List and description of all packages in CRAN from within R

Edit of an almost ten-year old accepted answer. What you likely want is not to scrape (unless you want to practice scraping) but use an existing interface: tools::CRAN_package_db(). Example:

> db <- tools::CRAN_package_db()[, c("Package", "Description")]
> dim(db)
[1] 18978     2
> 

The function brings (currently) 66 columns back of which the of interest here are a part.

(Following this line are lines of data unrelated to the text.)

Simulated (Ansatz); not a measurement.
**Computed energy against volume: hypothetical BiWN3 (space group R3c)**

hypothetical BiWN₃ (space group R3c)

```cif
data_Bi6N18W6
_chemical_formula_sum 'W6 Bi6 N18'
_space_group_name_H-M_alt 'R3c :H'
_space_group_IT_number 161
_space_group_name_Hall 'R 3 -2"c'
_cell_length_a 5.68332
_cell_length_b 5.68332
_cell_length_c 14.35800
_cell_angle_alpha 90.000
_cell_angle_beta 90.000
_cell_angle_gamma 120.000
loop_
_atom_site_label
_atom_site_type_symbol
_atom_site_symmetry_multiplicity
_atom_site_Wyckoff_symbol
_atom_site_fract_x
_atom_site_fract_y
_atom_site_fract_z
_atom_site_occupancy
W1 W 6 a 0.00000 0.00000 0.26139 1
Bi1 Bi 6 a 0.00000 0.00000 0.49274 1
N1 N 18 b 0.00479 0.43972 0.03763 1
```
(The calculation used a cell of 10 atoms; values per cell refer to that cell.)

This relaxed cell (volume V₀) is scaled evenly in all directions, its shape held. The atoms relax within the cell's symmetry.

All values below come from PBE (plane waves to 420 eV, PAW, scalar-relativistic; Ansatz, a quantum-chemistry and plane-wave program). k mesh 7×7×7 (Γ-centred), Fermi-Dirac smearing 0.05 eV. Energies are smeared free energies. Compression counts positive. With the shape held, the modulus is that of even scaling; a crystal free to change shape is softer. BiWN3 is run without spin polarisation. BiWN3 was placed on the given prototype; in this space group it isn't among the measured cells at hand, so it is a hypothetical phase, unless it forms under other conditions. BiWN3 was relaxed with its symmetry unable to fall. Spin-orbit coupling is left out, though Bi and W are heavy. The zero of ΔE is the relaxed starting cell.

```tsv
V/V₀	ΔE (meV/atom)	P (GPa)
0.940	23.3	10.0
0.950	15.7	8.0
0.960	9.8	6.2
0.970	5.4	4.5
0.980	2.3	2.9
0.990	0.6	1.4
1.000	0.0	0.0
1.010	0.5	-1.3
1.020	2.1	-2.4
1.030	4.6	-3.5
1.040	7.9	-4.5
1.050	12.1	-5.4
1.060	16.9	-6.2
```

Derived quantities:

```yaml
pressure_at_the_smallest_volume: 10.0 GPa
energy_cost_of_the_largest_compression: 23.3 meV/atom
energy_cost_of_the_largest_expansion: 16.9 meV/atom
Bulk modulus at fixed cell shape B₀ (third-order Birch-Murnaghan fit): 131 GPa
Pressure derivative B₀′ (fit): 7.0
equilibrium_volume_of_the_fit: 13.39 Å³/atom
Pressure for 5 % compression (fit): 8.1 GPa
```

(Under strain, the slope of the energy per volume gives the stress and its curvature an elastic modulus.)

I actually think you want "Package" and "Title" as the "Description" can run to several lines. So here is the former, just put "Description" in the final subset if you really want "Description":

R> ## from http://developer.r-project.org/CRAN/Scripts/depends.R and adapted
R>
R> require("tools")
R>
R> getPackagesWithTitle <- function() {
+     contrib.url(getOption("repos")["CRAN"], "source") 
+     description <- sprintf("%s/web/packages/packages.rds", 
+                            getOption("repos")["CRAN"])
+     con <- if(substring(description, 1L, 7L) == "file://") {
+         file(description, "rb")
+     } else {
+         url(description, "rb")
+     }
+     on.exit(close(con))
+     db <- readRDS(gzcon(con))
+     rownames(db) <- NULL
+
+     db[, c("Package", "Title")]
+ }
R>
R>
R> head(getPackagesWithTitle())               # I shortened one Title here...
     Package              Title
[1,] "abc"                "Tools for Approximate Bayesian Computation (ABC)"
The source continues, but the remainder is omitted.